At first blush that seems a reasonable view. After all, the polling they rely on shows Trump with higher negatives than many of the other candidates in the Republican race. "He's too polarizing," say the experts.
The conventional wisdom among most of the D.C. elite is that a Trump nomination would be disaster for a Republican Party that might face a weakened Hillary Clinton, or for that matter, a seemingly vulnerable substitute next November.
And so the whisper among these stale old experts is basically "how do we keep Donald Trump from ruining our chance to actually win an election that seems to be shaping up in our favor?"
Arguing that Trump appeals to a strong but limited base of voters has apparently become their new mantra. But that argument might be just as incorrect as those made earlier this summer when Donald Trump was dismissed as a sideshow of little substance and with no chance of winning the nomination.
After two dismal showings in presidential contests both in '08 and '12 it became conventional wisdom among longtime Republican "experts" to assign the blame for those losses to poor outreach to Latinos and an inability to capture the vote of younger Americans.
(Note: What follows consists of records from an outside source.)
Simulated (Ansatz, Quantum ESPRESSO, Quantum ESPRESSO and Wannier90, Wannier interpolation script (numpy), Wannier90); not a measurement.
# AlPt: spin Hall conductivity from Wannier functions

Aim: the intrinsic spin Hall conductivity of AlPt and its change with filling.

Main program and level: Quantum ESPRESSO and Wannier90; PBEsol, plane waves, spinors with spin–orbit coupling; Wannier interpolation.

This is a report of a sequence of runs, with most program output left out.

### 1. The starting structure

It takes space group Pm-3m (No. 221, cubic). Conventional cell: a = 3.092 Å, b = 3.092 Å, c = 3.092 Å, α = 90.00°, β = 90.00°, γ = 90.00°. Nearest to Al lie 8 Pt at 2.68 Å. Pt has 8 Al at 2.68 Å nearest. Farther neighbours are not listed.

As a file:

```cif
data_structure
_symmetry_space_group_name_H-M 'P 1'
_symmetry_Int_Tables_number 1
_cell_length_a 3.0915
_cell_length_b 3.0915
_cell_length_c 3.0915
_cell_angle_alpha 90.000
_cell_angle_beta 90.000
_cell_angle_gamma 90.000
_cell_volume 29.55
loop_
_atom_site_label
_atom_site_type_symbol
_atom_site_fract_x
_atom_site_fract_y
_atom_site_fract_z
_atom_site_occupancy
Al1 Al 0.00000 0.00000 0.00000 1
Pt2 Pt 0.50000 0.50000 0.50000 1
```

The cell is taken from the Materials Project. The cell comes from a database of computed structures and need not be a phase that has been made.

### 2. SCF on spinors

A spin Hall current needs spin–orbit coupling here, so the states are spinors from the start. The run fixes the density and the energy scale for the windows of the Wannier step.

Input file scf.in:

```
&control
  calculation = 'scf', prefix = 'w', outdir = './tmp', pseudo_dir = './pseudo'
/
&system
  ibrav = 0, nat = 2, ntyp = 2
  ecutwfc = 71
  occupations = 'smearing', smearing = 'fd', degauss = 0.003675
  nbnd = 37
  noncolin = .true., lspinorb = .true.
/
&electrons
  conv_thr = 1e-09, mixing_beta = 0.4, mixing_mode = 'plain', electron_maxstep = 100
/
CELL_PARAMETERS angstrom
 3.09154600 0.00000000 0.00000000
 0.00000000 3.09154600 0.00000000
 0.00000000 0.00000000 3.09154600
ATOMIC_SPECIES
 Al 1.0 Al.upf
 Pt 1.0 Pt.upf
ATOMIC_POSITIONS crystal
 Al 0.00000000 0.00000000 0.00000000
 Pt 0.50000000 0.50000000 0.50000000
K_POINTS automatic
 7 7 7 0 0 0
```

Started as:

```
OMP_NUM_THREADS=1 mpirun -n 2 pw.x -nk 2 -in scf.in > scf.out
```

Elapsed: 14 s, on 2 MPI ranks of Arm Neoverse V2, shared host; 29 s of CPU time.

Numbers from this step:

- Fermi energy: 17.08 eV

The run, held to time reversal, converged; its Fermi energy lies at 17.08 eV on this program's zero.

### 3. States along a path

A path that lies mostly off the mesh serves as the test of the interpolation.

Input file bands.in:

And solving these two problems would build a better mousetrap for the nominee in '16?
Perhaps. But there might be a more realistic approach given the fact that younger voters have skewed Democrat for quite some time and Latino voters are actually comprised of many different origins, with differing views on everything from religion to immigration.
What would likely win the Republicans the presidency in 2016 would be a surge of voters who view the current ruling class -- be that a Republican Congress or the Obama presidency -- as out of touch and ineffective.
Recent polls indicate that to be the case.
Elections are about a candidate and his or her backers building their own turnout model on Election Day. That means Republicans must not only convert some otherwise likely Democratic voters. They must also somehow motivate those who usually don't vote to rise up off of their couches and out of their recliners to somehow make an inconvenient trip to their polling place and cast a ballot.
What so many of the pundits seem to be missing in this year's race is that we are a nation where reality television and celebrity lives rule the airwaves and the Internet. For the moment, Trump's position in the polls would have us believe that he would do worse than former Gov. Jeb Bush or other potential nominees in November '16. But in reality, Trump is the best known commodity of the Republicans and his allegedly high "negative" numbers actually fall below the percent of voters who bailed on McCain and Romney in their presidential efforts.
No matter who the GOP nominee is in 2016 it is highly unlikely that he or she will make a huge dent in the African-American vote or the Latino vote. But it is certain that if the nominee can't appeal to "blue collar" voters, or the so-called "middle class," or can't motivate conservatives to vote at record numbers, then the Republican nominee will go down to defeat again.
It could be argued that Trump would fare no worse with black voters than recent nominees because his "tell it like it is" style might actually begin to catch on. And some in the Latino community believe his approach to immigration appeals to many in that community whose family members took the time to enter the country legally.
As for Trump being polarizing, do a Google search with keywords related to "too polarizing" and Ronald Reagan's 1980 campaign. The experts were wrong then, too.
Regardless, there are a sea of non-voters who could leap from their couches and vote for a reality star who they view to be real. And that could make Mr. Trump a potent force in a showdown with the Democrats.